Full disclosure: I am not a checklist kind of person. Every assessment I’ve ever taken confirms that my thinking preferences fall on the “people” and “ideas” side of the spectrum.  “Data” comes next, and “process” is a distant last place. In Myers-Briggs terms, I prefer spontaneity to planning ahead, and novelty to order and routine. That said, I’ve worked hard over the years to develop solid analytical and organizational chops to complement my creative thinking and high EQ. I have strong executive function capabilities, and I’m disciplined when it comes to meeting deadlines and managing projects at work. At home, however, I’m not as focused on tempering my default tendency to do things at the last minute. Which is why – I now realize – the whole Project Camp process turned out to be such an ordeal for me.

Key lessons learned for next year to avoid expensively overnighting hundreds of name labels from Canada and being, for most of my waking hours over a recent 48-hour period, an exceedingly unpleasant person to be around? Here are my top five. As you’ll see, they’re broad enough to cover just about any situation where having a plan, and allies to support you, can dramatically improve your odds of success. And your frame of mind.

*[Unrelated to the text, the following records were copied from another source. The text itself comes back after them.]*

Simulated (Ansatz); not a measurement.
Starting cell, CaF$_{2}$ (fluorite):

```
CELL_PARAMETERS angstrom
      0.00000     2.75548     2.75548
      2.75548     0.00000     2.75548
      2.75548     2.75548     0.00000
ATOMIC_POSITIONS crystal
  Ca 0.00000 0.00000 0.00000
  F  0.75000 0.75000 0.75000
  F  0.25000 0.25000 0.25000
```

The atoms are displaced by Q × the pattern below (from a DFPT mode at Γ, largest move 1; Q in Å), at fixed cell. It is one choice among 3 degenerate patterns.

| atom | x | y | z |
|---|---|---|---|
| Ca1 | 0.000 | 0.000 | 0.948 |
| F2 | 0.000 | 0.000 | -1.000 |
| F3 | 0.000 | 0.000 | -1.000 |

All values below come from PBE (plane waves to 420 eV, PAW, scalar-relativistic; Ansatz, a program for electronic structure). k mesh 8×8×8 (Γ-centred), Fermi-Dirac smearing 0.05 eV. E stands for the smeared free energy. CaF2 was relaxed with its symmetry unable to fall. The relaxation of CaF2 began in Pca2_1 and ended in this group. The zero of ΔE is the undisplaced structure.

1.  Talk to the experts: When it comes to packing, it turns out there are best practices – like sealing everything, by category, into labeled 2.5 gallon Ziploc bags that prevent clothes from getting wet and can be used to store gear between summers – that set the veterans apart from the neophytes. Figure out who you know has this type of specialized knowledge and pick their brains early. Don’t wait, like I did, to stumble on these tips accidentally, the night before you begin packing.

2.  Get organized: If I had created two files, early on in the process, where I stashed the steady stream of forms, manuals and instructions that came our way throughout the year from both camps (that I initially ignored and then couldn’t find), it would have saved me hours of logging onto parent website portals to look up important facts and deadlines that I didn’t have at my fingertips.

3.   Chunk up the work, make a timetable and stick to it: Spending half an hour, maybe an hour at the most, after creating said files to identify all of the different tasks that needed to get done between the fall and the spring and then assigning due dates to each of them would have made for a much smoother, more pleasant and cheaper process.

4.  Build a strong, unified team: Had I communicated a coherent, comprehensive vision to my husband of what Project Camp entailed, why I needed him on board and then proactively and calmly delegated discrete tasks, I’m certain he would have been happy to make the time to do them. Really. Conversely, enlisting (or worse, badgering) people to help at the last minute who haven’t been brought into the loop, have limited resources to contribute and have a different interpretation of what success looks like does not create ideal teaming conditions.

5. Maintain a healthy perspective: I’m not sending my children into combat, where having the right gear could literally mean the difference between life and death. This is camp. Most of what they bring will get dirty, damaged or destroyed. If they are missing something “essential,” they can borrow it – or improvise on their own to come up with a creative alternative. Which is one of the great life skills that summer camp is meant to foster, right?